Realm of Ice and Sky- Buddy Levy
St. Martin's Press
Release Date: January 28, 2025
Rating: 📚📚📚📚
Synopsis: Arctic explorer and American visionary Walter Wellman pioneered both polar and trans-Atlantic airship aviation, making history’s first attempts at each. Wellman has been cast as a self-promoting egomaniac known mostly for his catastrophic failures. Instead he was a courageous innovator who pushed the boundaries of polar exploration and paved the way for the ultimate conquest of the North Pole—which would be achieved not by dogsled or airplane, but by airship.

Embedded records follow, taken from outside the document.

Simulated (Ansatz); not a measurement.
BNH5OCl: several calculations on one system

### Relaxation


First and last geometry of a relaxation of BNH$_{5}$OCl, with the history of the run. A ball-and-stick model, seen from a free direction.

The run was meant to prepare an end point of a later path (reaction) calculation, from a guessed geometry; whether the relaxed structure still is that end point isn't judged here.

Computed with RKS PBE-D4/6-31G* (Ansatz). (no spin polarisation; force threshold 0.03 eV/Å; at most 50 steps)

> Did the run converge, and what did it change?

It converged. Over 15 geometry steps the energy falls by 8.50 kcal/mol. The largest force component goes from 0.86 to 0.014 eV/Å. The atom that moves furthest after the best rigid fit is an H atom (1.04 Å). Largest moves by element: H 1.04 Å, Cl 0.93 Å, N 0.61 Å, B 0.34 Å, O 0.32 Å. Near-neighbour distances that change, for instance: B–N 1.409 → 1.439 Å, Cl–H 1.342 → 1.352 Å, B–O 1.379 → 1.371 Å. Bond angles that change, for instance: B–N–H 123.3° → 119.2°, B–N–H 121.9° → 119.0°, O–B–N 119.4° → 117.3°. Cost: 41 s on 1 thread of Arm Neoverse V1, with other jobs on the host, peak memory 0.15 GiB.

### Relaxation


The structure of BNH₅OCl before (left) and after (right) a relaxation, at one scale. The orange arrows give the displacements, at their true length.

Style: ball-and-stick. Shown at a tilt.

American explorer Dr. Frederick Cook was the first to claim he made it to the North Pole in 1908. A year later, so did American Robert Peary, but both Cook’s and Peary’s claims had been seriously questioned. There was enough doubt that Norwegian explorer extraordinaire Roald Amundsen—who’d made history and a name for himself by being first to sail through the Northwest Passage and first man to the South Pole—picked up where Walter Wellman left off, attempting to fly to the North Pole by airship. He would go in the Norge, designed by Italian aeronautical engineer Umberto Nobile. The 350-foot Norge flew over the North Pole on May 12, 1926, and Amundsen was able to accurately record and verify their exact location.
However, the engineer Nobile felt slighted by Amundsen. Two years later, Nobile returned, this time in the Italia, backed by Prime Minister Benito Mussolini. This was an Italian enterprise, and Nobile intended to win back the global accolades and reputation he believed Amundsen had stripped from him. The journey ended in disaster, death, and accusations of cannibalism, launching one of the great rescue operations the world had ever seen.
Realm of Ice and Sky is the thrilling narrative of polar exploration via airship―and the men who sacrificed everything to make history.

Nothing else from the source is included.